12/29/07

Sunny Beaches, Exploding Windows, and Naked Bike Riders

It was Christmas Eve when I started writing this and it was the most unlike-Christmas eve I've ever had. There was no tree, lights, presents, and the only sign that it was Christmas was the one that said “By Executive order of the president of the United States the Padre Island National Seashore visitor's center will be closed Monday Dec 24th for Christmas eve and Tuesday Dec 25th Christmas day. I found that sign amusing because it sounded so dramatic and I even wondered if they didn't word it that way for a joke. All they had to do was say it was closed; it wasn't like Bush himself called them personally and told them to shut down.

It wasn't the kind of Christmas I would have wanted as a child, but these days it was right on target. I watched the sun go down over Laguna Madre in the west here at Padre Island and then an hour or so later it was the near full moon coming up over the Ocean in the East. There's a mysterious beauty about moonlight shinning on the ocean of a dark deserted ghostly beach. My dad was asleep in the van and without a soul around, for a moment I felt like the only person in the universe and there was no such thing as Christmas. Surprisingly enough there were more people here than I expected on Christmas day, which told me that there are more people than I thought looking for a non traditional Christmas. It was a sunny sixty degrees, and if not for a couple of people in Christmas hats, one wouldn't have known it was Christmas day.

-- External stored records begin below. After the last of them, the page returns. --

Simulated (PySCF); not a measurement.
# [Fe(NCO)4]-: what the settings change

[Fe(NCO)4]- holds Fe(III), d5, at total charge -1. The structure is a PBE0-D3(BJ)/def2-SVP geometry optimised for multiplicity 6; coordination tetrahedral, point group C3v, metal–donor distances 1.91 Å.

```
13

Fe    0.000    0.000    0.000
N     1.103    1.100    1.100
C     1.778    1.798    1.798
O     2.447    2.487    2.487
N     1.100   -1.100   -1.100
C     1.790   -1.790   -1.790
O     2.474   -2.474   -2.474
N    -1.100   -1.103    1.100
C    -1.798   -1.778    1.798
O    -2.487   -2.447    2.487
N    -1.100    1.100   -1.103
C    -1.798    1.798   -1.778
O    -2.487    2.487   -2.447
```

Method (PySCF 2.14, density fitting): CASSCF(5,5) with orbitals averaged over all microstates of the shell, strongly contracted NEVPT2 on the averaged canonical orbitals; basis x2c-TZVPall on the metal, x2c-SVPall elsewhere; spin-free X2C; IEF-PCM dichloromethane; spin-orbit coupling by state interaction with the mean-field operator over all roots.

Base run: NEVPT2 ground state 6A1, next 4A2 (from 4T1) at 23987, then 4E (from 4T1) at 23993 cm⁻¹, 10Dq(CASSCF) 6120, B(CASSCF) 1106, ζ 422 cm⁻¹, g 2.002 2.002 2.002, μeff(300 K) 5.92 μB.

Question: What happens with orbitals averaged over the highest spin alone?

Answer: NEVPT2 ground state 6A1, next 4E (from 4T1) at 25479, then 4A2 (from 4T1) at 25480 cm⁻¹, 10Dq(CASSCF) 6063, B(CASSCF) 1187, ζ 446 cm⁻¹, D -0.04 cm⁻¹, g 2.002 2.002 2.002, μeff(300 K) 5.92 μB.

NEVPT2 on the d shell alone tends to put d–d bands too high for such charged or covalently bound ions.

I celebrated by putting on my t-shirt and shorts and going for an extra long jog along the Ocean. This is probably the nicest Texas beach area that I have seen so far and much cleaner and more scenic than Surfside in Freeport . Of course it was another cold shower, but I'm not complaining. It was clean and it worked. The rule of the trip is; I only jog when I know I can shower and that isn't too often. Maybe I shouldn't be admitting that.

Being the off season there weren't many people around, but occasionally I would pass a person or two as I was jogging. I had gone about three miles to the north and a guy on a bike who was wearing a t-shirt, shorts, glasses, and a hat, passed me and I said hello as I did to everyone else. About ten minutes later I turned south and started heading back when I saw the same bike rider in the distance. He had taken his shirt off and then as he got closer I noticed his shorts were gone and I was like—did he put on a thong or something? I saw a guy in Florida wearing a thong once and I thought it was ridiculous, so I thought, is this another one? Then as he got really close I realized he was stark naked and I was like... What the fuc##!!!

So what possessed him to take his clothes off and ride his bike naked?

Well, I wasn't about to ask him, but I had a couple of theories. Maybe he was gay and was hoping that I was too and he wanted to show me what he's got, or maybe he was running a fever of a hundred and six and he needed to cool off. It was a nice day, but it was way too chilly for a naked bike ride (I only do it when it's about 100). What ever it was, I concluded that he was a first class whack job screw ball who needs a good shrink. One bad bump on a bike with no support down there could end a guy's bike riding career for good and I think the men of the world would agree.

On the other hand, if it had been a nice looking whack job screwball of a woman, I might have started jogging along side of her and tried something clever and funny for the fun of it like…. “I love your bathing suit! It has such a cool transparent look, and it really shows off your curves and things. By the way, I seem to have run further than I thought and I'm simply exhausted do you think you could give me a lift on your handlebars?

In other exciting news from the road, we were about thirty miles outside of Bay City Texas last Friday on route 35 when for no apparent reason the driver side window exploded into a million little pieces. My dad seriously thought that I had been shot and was expecting to see blood running out of me somewhere. After all, this is gun happy Texas ; look what happens when Texans become presidents. (That's for you Brian) I don't know what caused it, but it scared the living shit out of me and I'm lucky that none of it wound up in my face or eyes. Most of it was in my lap and on the floor.

To sum up my disposition on this trip, yesterday morning I was sitting outside in my t-shirt in the sun playing my guitar and my dad was watching and listening. After about five minutes he said “It must be nice to be able to play music and sit out here like this, you look like a happy being" Throughout the day I thought about his observation of me and it was more like, there's not much around here to make me unhappy. It's a simple, sunny, worry free existence, and no wonder I look like a happy being; I am. I'm not the only one either. Last night as we sat by the beach watching the sunset over Laguna Madre my dad said quote un-quote “this is living”. He's even thinking about finishing out the winter here by himself while I go back on a train.

That being said, though I'm looking forward to getting back to the band, it will be tough to leave this mild and pleasant weather. I hope this update finds you all well and that your holidays were memorable.

From the world of sunny beaches, exploding windows, naked bike riders, and Wal-Mart super centers (oh yeah, I forgot to tell you about those. I'll cover that in my next update) this is me signing off at Padre Island.